March Slice of Life No. 28
It was the summer of Mt. St. Helens.
We were living in Arlington, Texas – then a small town situated between Dallas and Fort Worth. By early June, a high pressure ridge had formed over the Midwest, refusing to be budged, swathing us in layers of heat.
By mid-June the mercury in thermometers was racing over 100; it topped that mark for a total of 69 days that summer. Sixty-nine days — that’s almost seven weeks!
The mercury’s high point was on June 26th and 27th when it pushed to 113 two days in a row.
For 42 consecutive days (that’s right, 42 days is SIX WEEKS, beginning on June 23 and continuing until August 3) the mercury got stuck over 100 – day and night.
At least 1250 deaths were directly attributed to the heat that summer. It is listed in records as one of the great natural disasters suffered by our country.
They say we broke 29 heat records that summer. Many of them still stand at the time of this writing.
It was during this heat wave that the following incident took place.
“Not yet. It is still too hot,” I responded for the umpteenth time.
My three children had been pestering all week to go bike riding. But I had stalled. It was too hot. I’d rather float in our pool.
But they persisted. And I had promised we would today.
Evening came and the temperature dropped one degree as the scorching sun lowered itself in the sky. Excitedly the three mounted their bikes.
They knew the route.
There were no busy streets to cross.
They were off.
I followed behind reluctantly.
I was sitting tall on my bike trying to catch the full effect of the air moving over my body, hoping it would offer some relief from the heat. I deliberately rode under the low branches of oaks, mulberries, and pecans that lined our streets.

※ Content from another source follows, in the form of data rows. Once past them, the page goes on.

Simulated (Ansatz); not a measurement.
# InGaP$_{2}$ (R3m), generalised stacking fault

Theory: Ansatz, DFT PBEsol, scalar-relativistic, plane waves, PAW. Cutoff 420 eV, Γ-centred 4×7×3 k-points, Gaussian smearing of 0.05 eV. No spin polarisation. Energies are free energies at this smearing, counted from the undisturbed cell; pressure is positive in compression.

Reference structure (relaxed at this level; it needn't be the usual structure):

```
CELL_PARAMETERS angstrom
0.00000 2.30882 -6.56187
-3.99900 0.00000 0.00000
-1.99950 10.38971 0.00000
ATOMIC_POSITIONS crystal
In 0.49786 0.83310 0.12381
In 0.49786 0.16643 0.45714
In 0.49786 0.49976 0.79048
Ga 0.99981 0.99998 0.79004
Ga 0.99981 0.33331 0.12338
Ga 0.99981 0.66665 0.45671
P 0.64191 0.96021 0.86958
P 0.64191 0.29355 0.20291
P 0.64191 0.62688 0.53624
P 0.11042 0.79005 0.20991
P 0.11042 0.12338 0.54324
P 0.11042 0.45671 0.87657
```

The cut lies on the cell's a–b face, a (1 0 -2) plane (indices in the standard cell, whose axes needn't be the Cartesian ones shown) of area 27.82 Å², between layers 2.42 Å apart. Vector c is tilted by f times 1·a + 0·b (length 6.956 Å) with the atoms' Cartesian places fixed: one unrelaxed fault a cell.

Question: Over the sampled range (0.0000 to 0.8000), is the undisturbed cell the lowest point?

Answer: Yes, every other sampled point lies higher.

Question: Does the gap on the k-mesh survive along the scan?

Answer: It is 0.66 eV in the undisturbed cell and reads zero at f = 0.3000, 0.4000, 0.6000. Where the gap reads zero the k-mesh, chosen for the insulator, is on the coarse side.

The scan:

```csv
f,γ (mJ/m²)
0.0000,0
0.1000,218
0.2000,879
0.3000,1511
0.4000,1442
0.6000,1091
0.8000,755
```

Suddenly something wet hit my bare arm. It had a cooling sensation. Then I felt the sudden drawing up of my skin as it dried. What?! I looked down. Splattered on my bare arm was a very large blotch of white tinged with greenish yellow and a bit of purple. Yuck, it’s been eating mulberries, I thought.
I braked, hopped off my bike, and hollered for my three little bikers. They turned around and rode back to me.
I held out my arm, “We’re going back.”
A volley of rapidly fired utterances followed.
“But we waited all day…. “
They became resourceful–
“Here. Wipe it off with these leaves…”
“Wipe it on the bottom of your sandals.”
“It’s dry so can’t you wait ’til our ride’s over?”
“We waited ALL day.”
“It’s going to be too late.”
I ask you, my reader, What would you have done?
Many summers have come and gone since that evening — the evening a bird on a branch targeted me and I aborted a promised bike ride. The memory of that evening has not faded. It is a tale often told, a tale passed to the next generation. There is no redemption for me.